As we continue back towards the Music Pavilion, we take a quick look back at the Flying Machine.

(X) Sir Hiram Maxim Captive Flying-Machine
Willow Grove Park will introduce for the season of 1905 the Sir Hiram Maxim Captive Flying-Machine, and the patrons will be accorded the privilege of the first opportunity in America to indulge in the delights of this newest and most notable product of the genius of the “Edison of England” - Sir Hiram Maxim, inventor of the Maxim gun and other celebrated mechanical achievements. The first of these “flying machines” was erected at Earl’s Court, London, only last May. It attracted wide attention, not only by the reason of the fame of its inventor, but also because of its novel character as an amusement enterprise. So pronounced was its immediate success that another machine was put up at the Crystal Palace, London, later in the summer, and it made as great a sensation as the first.
Briefly described, the Flying-Machine consists of a central structure, 100 feet high, with ten great extending arms from which are suspended ten “airships” in which the passengers take their novel flight. When all are comfortably settled in the luxuriously fitted ships, the huge arms begin to revolve and the ships move off in widening circles. Under full headway the ships travel more than 600 feet at each revolution, and their own momentum are carried high into the air at the ends of their steel cables.

A corps of uniformed guards, courteous and obliging, are maintained, whose services are rarely required except to direct visitors to the numerous places of interest. No intoxicants are dispensed or permitted anywhere within the limits of the Park; this is a feature that should commend itself especially to Sunday-schools and church organizations seeking an ideal place for an outing.

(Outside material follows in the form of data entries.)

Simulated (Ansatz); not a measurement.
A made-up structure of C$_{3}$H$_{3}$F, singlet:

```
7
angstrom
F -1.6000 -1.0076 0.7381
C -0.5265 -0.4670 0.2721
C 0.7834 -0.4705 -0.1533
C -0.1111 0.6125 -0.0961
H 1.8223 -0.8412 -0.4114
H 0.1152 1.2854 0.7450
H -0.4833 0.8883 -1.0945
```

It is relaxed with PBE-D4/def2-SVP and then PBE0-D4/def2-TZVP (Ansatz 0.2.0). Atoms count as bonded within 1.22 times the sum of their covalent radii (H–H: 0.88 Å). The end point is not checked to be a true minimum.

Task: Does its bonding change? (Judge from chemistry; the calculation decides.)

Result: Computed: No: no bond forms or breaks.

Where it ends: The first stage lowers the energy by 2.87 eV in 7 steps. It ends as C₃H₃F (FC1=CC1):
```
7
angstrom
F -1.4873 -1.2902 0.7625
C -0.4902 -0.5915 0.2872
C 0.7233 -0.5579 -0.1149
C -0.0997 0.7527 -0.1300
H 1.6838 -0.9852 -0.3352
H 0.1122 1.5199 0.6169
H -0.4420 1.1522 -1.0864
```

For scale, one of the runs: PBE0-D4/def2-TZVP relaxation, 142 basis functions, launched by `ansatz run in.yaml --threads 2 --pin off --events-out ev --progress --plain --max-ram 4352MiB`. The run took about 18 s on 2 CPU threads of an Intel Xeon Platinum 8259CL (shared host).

Passing the Administration building we come to the impressive Sir Hiram Maxim Flying Machine, otherwise known as the Airships. We read from the booklet:

(W) The Administration (Building)
The building is a very pretty structure of brick and stone, fashioned after the colonial style of architecture. Here may be seen neatly framed portraits of the conductors of the famous bands and orchestras that have been played at WGPark; also views of the Park and of special events. One of the most commendable features of the Park is the presence of a physician, whose services are at all times at the command of the patrons gratuitously.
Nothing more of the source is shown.